This post is inspired by a memory that surfaced from elementary school;
Sometime during 4th grade, after the death of my Nana, Mom and I had a hard morning.
We were running late getting me to school. I do not know if my Mom was working at the time, so I am unsure if this feeling of rush and force was bigger than just me not getting to school on time, maybe there was more at stake than I knew.
Let me set the scene for you;
None of the clothes I want to wear are clean so Mom has forced me into a pair of jean shorts I am mortified to be seen in and some dumb shirt I do not like.
Here is the thing about these shorts; first you should know when I was kid money was tight so Mom got resourceful at times. She had a talent for sewing, she made both mine and my cousin’s first communion dresses and you would never have known they were not some expensive store bought dresses like the other girls. What my Mom created for me did not always line up with what 9-year-old fashion was at the time.
These shorts had been jeans that I ripped the knees out of while playing outside the prior summer. We could not afford to throw away clothes that still fit so Mom attempted to transform them into shorts and the end product fell short. I gave it little thought because I had another pair of jeans and a pair of shorts I could wear and re-wear so no one at school ever had to see my Mom’s creation anyway.
This particular morning my Mom had decided I would not re-wear my jeans for what was probably the 11th time in a row, with no other clean bottoms to wear she told me to put on the hacked up shorts.
So I was already sitting in dread of what the day would hold for me, I would surely be a target in these awful shorts, while I frantically tore up my closet floor looking for my sneakers as my Mom yelled we have to leave now!
My sneakers were no where to be found! How was I going to go to school shoe-less? Guess I would just have to stay home.
My Mom was having none of it. She shoved my fancy white church shoes (which were covered in scuff marks from climbing on everything in sight) over my colorful tube socks and told me to head for the car.

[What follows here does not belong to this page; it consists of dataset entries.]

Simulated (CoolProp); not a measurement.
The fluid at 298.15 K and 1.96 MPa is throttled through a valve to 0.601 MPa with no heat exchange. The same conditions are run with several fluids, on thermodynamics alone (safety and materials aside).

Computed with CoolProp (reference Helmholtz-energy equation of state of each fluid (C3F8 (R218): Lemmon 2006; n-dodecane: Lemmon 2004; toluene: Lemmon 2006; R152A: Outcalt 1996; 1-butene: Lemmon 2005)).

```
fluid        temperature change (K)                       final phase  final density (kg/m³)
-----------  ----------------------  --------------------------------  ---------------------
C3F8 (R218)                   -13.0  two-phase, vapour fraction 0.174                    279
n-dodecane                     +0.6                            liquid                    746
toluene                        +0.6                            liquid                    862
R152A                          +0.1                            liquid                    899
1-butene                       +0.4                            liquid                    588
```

I was stupefied. What was she doing?! My protests were fierce and immediate; Mom I can’t wear my church shoes, I have to wear sneakers for PE or they won’t let me participate and I will get in trouble!
She did not budge and with that I was off to school in my rag tag jean shorts, dumb shirt, colorful tube socks and fancy white scuffed up church shoes.
My Mom dropped me off and left. I was so ashamed my eyes were burning before I got out of the car. I did not know how I was going to face the fourth grade, I did not know how I was going to survive the day.
This was my first walk of shame. I was late, the car ramp was empty. Alone I walked through the vacant halls, the little heels on my fancy white scuffed up shoes clacking an echo all the way to the brown metal door of my classroom. I peeked in the slatted window on the door, everyone was in their seats, class had started. I knew the moment I opened that door all eyes would be on me.
It must have been bad because I lose my memory here.
I pick back up maybe 30 minutes later; I am at my teacher’s desk, I am crying, I am asking to go see the guidance counselor. I have become close with our guidance counselor this year, I have spent some time talking with her between Nana dying and my cousin and first best friend being removed from the family and living in a group home.
In the counselor’s office she listens as I cry. She knows my Mother and thinks fondly of her, she tries to balance my feelings for me. There is no balance to be struck, I am wounded and I have no room for whatever my Mother’s truth might be. In my mind she made me prey and then abandoned me in the lion’s den that was the 4th grade.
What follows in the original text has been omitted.